For the next month, the state's independent commission on reapportionment will be touring the state, listening to the public views on how districts for Congress and the state legislature should be drawn up in the wake of the 2020 Census. On Wednesday, they were at the Burchfield Penney Art Center.
There are a lot of rules for drawing up the districts, starting with equal numbers. Beyond that, the public has a lot of views, from racial representation to maintaining communities of interest.
The lines are also very political and Albany Democrats are absolutely in control of the boundaries, subject to possible court cases. The process is so contentious, in fact, that when preliminary lines were drawn, Republicans and Democrats couldn't agree, so each drew up its own lines for the public to see.
Chautauqua County Executive P.J. Wendel pleaded for a Southern Tier congressional district, as it is now and has been.
"The residents of the Southern Tier need a strong voice in Washington. We have distinct needs that cannot be watered down or ignored by having our communities merged into areas dominated by Buffalo and Niagara Falls," Wendel said. "With great respect, the leadership in those counties and those cities you do not share our priorities, interest or ways of life. Traditionally, differences between the Southern Tier, Western and Central New York have been mirrored in the congressional and state legislature district boundaries."
Corning Republican State Assemblymember Philip Palmesano said some communities are hurt by bad Census numbers for communities with state prisons.
"In the Town of Attica, for example, the Census Bureau reported a population of 227 prisoners in the Wyoming Correctional Facility. The Department of Corrections reported a prison population of 1,165. That leaves the prison block for the Wyoming Correctional Facility with a negative 938. This has the effect of reducing the actual non-prison population in the rest of the Town of Attica by over 25%," Palmesano said.

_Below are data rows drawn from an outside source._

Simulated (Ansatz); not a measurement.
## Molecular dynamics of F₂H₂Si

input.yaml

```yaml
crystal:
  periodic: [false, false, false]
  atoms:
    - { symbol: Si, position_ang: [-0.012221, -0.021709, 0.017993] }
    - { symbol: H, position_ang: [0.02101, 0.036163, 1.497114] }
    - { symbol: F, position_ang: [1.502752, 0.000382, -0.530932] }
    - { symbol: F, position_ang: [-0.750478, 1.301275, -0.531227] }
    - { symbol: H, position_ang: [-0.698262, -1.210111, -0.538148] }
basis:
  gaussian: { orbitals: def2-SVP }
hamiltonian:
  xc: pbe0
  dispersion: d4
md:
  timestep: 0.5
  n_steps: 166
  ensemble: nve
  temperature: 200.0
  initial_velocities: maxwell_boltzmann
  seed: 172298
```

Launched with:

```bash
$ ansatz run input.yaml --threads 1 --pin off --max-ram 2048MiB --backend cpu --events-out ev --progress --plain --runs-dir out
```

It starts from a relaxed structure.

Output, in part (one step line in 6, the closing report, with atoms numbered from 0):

Those numbers are important because the districts are supposed to have populations as close in numbers as possible.
Shirley Hamilton said that shouldn't mean a district including Niagara Falls and Rochester.
"Buffalo and Niagara Falls are communities of interest, as defined by the redistricting guidelines. We ask that you comply with the Voting Rights Act and the guidelines which created this commission and grant us the right to be a district in which we the people have a voice and demonstrate that our vote matters," Hamilton said.
Hamilton is president of the Niagara Falls branch of the NAACP. She doesn't want another iteration of the infamous "earmuff district," which included the Cataract City and then included a narrow slice of land along Lake Ontario and Rochester.
The deadline for drawing the districts depends on an item on the November ballot, but is either Jan. 1 or Jan. 15.